I’m kind of different as an engineer. I tend to think abstractly, whereas most engineers have a fairly linear logic. Abstract logic works well for problem solving, but is less concrete. I form code, whereas most others erect code. My strength is in simplifying ideas and bridging contexts. Other engineers are often better at remembering terminology and syntax. I have to look that stuff up constantly. I benefit them by exploring thoughts. They benefit me by exploring function.
For most of the last decade I have worked on, of all things, products that help you clean up your Mac. They help you find stuff, get rid of what you don’t need or want, organize, and generally manipulate files and data on your hard drive. I’ve also done a lot of work related to security, like controlling which applications are allowed to send data to the Internet, or what storage devices are allowed to connect to your computer. Lots of challenging stuff.
Lately, I’ve been working on graphics products. I have done some work on apps for the iPhone and iPad. Now I’m working at getting a major graphics product on the Mac App Store. It has features using Flash that I have to make not use Flash. I’m enjoying that immensely, because the problem is so unusual. There is UI built with Flex that requires Flash to display. I’m creating a Cocoa based UI that needs to keep the same look and feel and snap into place without requiring major adjustments to the application. The original implementation was selected to allow for a single, powerful cross-platform solution. My work will mean having two implementations of this particular UI. That sucks to maintain, but it will result in a much more efficient and somewhat nicer UI experience for Mac users.
From PRINT “Hello” on the Apple II+, I’ve come a long way. Today, I get to have Senior in my job title. I get to work with the coolest technologies on the coolest hardware. Though sometimes it’s torture (I shiver when I think about dealing with kernel extensions again), I’ve found where I belong. I don’t think it would be the same for me on any other platform. I’m not saying it couldn’t be, but at this point I’ve become so attached to what I like about Apple that it virtually defines me as a software engineer.
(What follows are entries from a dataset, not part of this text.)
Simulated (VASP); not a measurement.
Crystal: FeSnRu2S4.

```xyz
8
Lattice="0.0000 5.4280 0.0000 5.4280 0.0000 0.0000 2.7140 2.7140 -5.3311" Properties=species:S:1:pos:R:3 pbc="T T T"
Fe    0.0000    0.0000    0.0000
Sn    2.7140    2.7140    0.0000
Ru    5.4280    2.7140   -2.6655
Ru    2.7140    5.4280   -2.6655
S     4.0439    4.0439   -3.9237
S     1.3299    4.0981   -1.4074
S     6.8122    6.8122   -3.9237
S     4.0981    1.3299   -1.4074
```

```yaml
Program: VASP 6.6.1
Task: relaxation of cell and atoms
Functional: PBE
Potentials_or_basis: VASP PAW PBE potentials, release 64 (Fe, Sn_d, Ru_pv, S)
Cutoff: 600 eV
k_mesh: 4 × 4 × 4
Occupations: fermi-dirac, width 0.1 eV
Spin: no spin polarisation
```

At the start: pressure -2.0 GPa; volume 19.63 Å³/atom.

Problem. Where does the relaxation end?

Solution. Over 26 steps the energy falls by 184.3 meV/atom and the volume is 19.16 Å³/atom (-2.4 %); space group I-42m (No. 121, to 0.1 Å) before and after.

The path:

I’m not a zealot. I’m well aware of the Reality Distortion Field. What I love about Apple is philosophical. In practice, yeah, I may differ on things. They’re not perfect. Heck, you can be sure that within Apple there are people fighting over design decisions. Steve doesn’t decide them all. All I can say is that I am happy overall as a user and I really like coding for their products. It fits me. I have nothing against Windows, Linux, or anything else. I know great engineers working on those platforms. I’m just happy to do what I do.